REM The table was created using an aggregation by state and
REM county but below, the "agg" function is able to calculate
REM the approximate percentile when aggregating by state alone.
REM First, here is the exact result from the base table...
select state,median(volume)
from approxt
group by state;
REM This is the approximate result generated using the intermediate <i>agg</i> table.
select state, to_approx_percentile(approx_percentile_agg(detail),0.5)
from agg
group by state;
REM This is the foundation for materialized view rewrite functionality (coming up next).

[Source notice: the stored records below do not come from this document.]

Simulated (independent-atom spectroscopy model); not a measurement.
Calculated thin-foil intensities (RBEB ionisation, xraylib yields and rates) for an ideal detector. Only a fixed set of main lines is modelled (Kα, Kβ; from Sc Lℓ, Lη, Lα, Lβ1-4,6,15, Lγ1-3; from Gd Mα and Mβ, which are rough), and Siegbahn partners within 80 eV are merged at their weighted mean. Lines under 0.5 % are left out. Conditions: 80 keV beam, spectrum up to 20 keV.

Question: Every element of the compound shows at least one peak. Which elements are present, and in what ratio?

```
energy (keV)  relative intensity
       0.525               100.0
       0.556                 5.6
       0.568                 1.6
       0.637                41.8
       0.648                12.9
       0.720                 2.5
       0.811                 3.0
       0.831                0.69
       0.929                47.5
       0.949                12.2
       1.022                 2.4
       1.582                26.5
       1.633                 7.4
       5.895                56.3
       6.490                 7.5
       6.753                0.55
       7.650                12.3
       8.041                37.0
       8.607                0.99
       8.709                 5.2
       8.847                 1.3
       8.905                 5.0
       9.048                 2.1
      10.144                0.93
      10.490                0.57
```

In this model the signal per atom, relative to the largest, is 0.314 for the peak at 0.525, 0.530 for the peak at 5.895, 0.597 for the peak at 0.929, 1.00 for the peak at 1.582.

The approximate query functions can be used with materialized views for transparent query re-write.
REM Clean up...
declare
ORA_12003 exception; pragma Exception_Init(ORA_12003, -12003);
begin
execute immediate 'drop materialized view count_d_mview';
exception when ORA_12003 then null;
end;
/
REM Create a materialized view (MV) for APPROX PERCENTILE
create materialized view pctl_mview enable query rewrite as
select state, county, approx_percentile_detail(volume) detail
from approxt
group by state, county;
REM Gather stats...
exec dbms_stats.gather_table_stats(ownname=>null,tabname=>'pctl_mview');
REM The following query re-writes to the materialized view, aggregating by state.
REM Note how Approx Median can use the Approx Percentile that was defined in the MV.
select state, approx_median(volume)
from approxt
where state = 'CA'
group by state;
REM Take a look at the plan...
explain plan for
select state, approx_median(volume)
from approxt
where state = 'CA'
group by state;
SELECT * FROM TABLE(dbms_xplan.display);
Query re-write can be used with approximate count distinct too.
declare
ORA_12003 exception; pragma Exception_Init(ORA_12003, -12003);
begin
execute immediate 'drop materialized view count_d_mview';
exception when ORA_12003 then null;
end;
/
REM Create an MV for approximate count distinct
create materialized view count_d_mview enable query rewrite as
select state, county, approx_count_distinct_detail(volume) detail
from approxt
group by state, county;
REM Gather stats...
exec dbms_stats.gather_table_stats(ownname=>null,tabname=>'count_d_mview');
REM Query re-writes to MV aggregating by state and county...
select state, county, approx_count_distinct(volume)
from approxt
where state = 'CA'
group by state,county;
REM check the execution plan...
explain plan for select state, county, approx_count_distinct(volume)
from approxt
where state = 'CA'
group
by state,county;
SELECT * FROM TABLE(dbms_xplan.display);
REM Query can also re-write to the MV, aggregating by state alone...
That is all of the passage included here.